Chapter 6 - Appendix

DataVisor Packages: Generic, Transaction Fraud, Application Fraud, Promo Abuse, Anti-Money Laundering, Global Intelligence Network. Based on your purchase options one or more will be visible.

DataVisor Operator Function List:

Operator name

Description

AND

If both Condition one and two are satisfied, returns True - otherwise returns False

AVERAGE

Calculate average value of a feature.

The sourceFeatureName should be tagged as time series in event config.

Argument values list of values to calculate average from, while isToRoundValue is a Boolean Argument.

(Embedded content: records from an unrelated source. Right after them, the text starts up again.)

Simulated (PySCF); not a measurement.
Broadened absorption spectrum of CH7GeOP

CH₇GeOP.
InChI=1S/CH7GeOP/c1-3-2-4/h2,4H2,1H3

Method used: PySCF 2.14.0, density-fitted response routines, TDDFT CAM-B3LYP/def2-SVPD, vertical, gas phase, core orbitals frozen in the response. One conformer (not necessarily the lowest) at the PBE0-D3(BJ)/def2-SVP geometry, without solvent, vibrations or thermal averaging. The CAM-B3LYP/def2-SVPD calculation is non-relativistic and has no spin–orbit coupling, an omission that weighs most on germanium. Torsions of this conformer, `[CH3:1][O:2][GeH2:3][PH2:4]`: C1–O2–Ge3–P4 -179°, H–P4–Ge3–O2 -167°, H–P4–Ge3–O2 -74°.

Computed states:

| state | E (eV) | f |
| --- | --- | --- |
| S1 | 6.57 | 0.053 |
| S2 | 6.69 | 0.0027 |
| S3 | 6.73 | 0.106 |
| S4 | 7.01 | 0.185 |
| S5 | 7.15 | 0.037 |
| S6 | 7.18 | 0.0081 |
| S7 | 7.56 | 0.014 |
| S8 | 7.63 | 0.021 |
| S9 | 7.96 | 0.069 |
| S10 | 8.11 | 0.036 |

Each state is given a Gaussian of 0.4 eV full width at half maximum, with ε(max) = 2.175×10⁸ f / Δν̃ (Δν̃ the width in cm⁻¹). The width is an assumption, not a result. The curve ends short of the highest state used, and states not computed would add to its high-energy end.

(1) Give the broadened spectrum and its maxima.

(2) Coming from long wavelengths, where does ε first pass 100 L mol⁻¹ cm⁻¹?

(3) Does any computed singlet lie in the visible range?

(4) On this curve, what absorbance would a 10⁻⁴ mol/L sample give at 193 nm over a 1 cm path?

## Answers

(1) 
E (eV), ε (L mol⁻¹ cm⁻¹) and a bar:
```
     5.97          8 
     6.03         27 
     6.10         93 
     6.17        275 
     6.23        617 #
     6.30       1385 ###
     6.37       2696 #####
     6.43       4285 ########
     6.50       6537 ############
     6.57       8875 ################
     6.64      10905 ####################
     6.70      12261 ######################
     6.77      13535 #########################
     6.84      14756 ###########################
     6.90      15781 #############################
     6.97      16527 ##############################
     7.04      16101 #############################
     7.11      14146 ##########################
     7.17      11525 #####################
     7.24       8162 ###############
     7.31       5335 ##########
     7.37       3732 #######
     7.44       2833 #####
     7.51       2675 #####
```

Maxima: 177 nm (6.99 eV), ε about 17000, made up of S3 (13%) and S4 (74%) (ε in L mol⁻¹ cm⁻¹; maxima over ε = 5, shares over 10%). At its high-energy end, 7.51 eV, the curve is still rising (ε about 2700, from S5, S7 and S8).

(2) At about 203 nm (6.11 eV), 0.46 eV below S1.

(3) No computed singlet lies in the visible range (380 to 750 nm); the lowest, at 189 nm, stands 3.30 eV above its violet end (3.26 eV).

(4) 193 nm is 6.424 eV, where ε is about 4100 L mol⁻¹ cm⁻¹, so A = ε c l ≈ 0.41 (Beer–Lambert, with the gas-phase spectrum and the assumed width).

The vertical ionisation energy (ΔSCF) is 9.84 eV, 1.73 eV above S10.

AVERAGE_GREATER_THAN_OR_EQUAL_TO

Compare the average of the list of numeric values against a base value, and returns True or False.

BOT_PATTERN_EVENTS

Check the interval between a series of events (all event types), and detect if those events are created by bot. We then return True or False.

BUCKETIZE_FOR_E_ATTRIBUTE

Generate an integer value that bucketizes a non-negative input value according to desired type of bucketization and desired sizes of the buckets.

BUCKETIZE_FOR_U_ATTRIBUTE

Generate a set of integer values that bucketize a set of non-negative input values according to desired process type of the input set, the desired type of bucketization and desired sizes of the buckets.

CAP_COUNT

If value of sourceFeatureName is greater than capCountThreshold, return capCountThreshold, otherwise return value

CHECK_CHINESE_STRINGS_MISMATCH_IN_TWO_FIELD

Check whether the applicant has mismatched Chinese Addresses/Company names in two fields (normally one from application form, the other from credit report). It's a "fuzzy" check that it handles the case when they are not exactly-matched, but actually representing the same thing.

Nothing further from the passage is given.